Hannah Scates Kettler, Iowa State University

In: Sarah E. Bond, Paul Dilley, and Ryan Horne, eds. 2021. Linked Open Data for the Ancient Mediterranean: Structures, Practices, Prospects. ISAW Papers 20.


Abstract: As with many new kinds of research, new rules must be created on the fly and new ways of sharing and distributing research begin to pop up in unexpected and, generally, unorganized ways. As with many disciplines, structures emerge to support the maturing methodology and 3D is at the juncture of innovation and the necessity of structure. In order to support the continuation of 3D research, innovation and new knowledge creation is only possible if it can be shared, disseminated and live beyond the velocity of technological obsolescence. The possibilities inherent in Linked Open Data combined with the need for contextual, complex and diverse data for 3D research have the potential to develop into a robust way of interacting, teaching, and learning with 3D ancient scholarship. The initiatives mentioned herein are actively building the infrastructure to enable more projects to participate in this new research methodology. Yet there are some foundational principles and examples one can draw upon when approaching their 3D dataset for integration with linked open data requirements. Following continued development via initiatives like Community Standards for 3D Preservation (Cs3DP), and others, is one way to maintain connection to this evolving and exciting area of study.

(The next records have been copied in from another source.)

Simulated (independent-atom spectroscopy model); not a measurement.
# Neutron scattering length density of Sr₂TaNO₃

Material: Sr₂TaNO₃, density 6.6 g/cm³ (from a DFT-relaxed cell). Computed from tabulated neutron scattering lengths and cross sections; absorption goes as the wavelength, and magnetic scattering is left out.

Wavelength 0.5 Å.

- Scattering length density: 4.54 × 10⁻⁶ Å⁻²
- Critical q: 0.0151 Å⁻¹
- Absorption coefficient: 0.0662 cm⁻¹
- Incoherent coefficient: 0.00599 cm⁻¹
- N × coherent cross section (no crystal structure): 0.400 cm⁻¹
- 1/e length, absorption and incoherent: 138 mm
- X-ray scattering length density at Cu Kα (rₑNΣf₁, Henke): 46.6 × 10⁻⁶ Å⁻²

Library of Congress Subjects: Three-dimensional modeling; Linked data.


Research in the third dimension has increased significantly in the last 20 years. Before, 3D scholarship was relegated to institutions with large amounts of funding, but as 3D technology becomes increasingly more economical, more and more institutions and researchers are conducting and producing their research as a 3D expression.1

As with many new kinds of research, the approaches and methodologies are tested in ways not anticipated before. New rules have to be created on the fly and new ways of sharing and distributing said research begin to pop up in unexpected and, generally, unorganized ways. As with many disciplines, structures emerge to support the maturing methodology and 3D is at the juncture of innovation and the necessity of structure. In order to support the continuation of 3D research, innovation and new knowledge creation is only possible if it can be shared, disseminated and ultimately, live beyond the velocity of technological obsolescence.

Recalling myriad museum exhibits utilizing 3D like “The Mourners: Medieval Tomb Sculptures from the Court of Burgundy,” which was a traveling exhibit between the Dallas Museum of Art and Musée des Beaux-Arts funded by the French Regional American Museum Exchange in 2010, or recall the impact of Adobe’s Flash platform and its impact on 3D animation,2 or the rapid turnover of augmented reality apps that contained 3D experiences.3 Today, the majority of these projects and platforms are no longer supported or the technology has changed such that these platforms no longer function, leaving the 3D orphaned and unattainable and relegated to individual memory. If you’re anything like me, your memory, perhaps, is not the most reliable research methodology.4

One need not rely on the lifespan of a piece of rendering software in order to interact with, or view 3D scholarship. The visualization of the data is not the only product that lends itself to Linked Open Data. 3D research need not be bound by the technology as it has been in the past. Linked Open Data has the potential to not only aid in the discovery of 3D research, but also aid in the creation of new relationships that provide context to 3D data, provide pathways for viewing and interaction (should appropriate metadata be captured) and therefore provide an extension on a much too short lifecycle for 3D by supporting reuse and revitalization of these data.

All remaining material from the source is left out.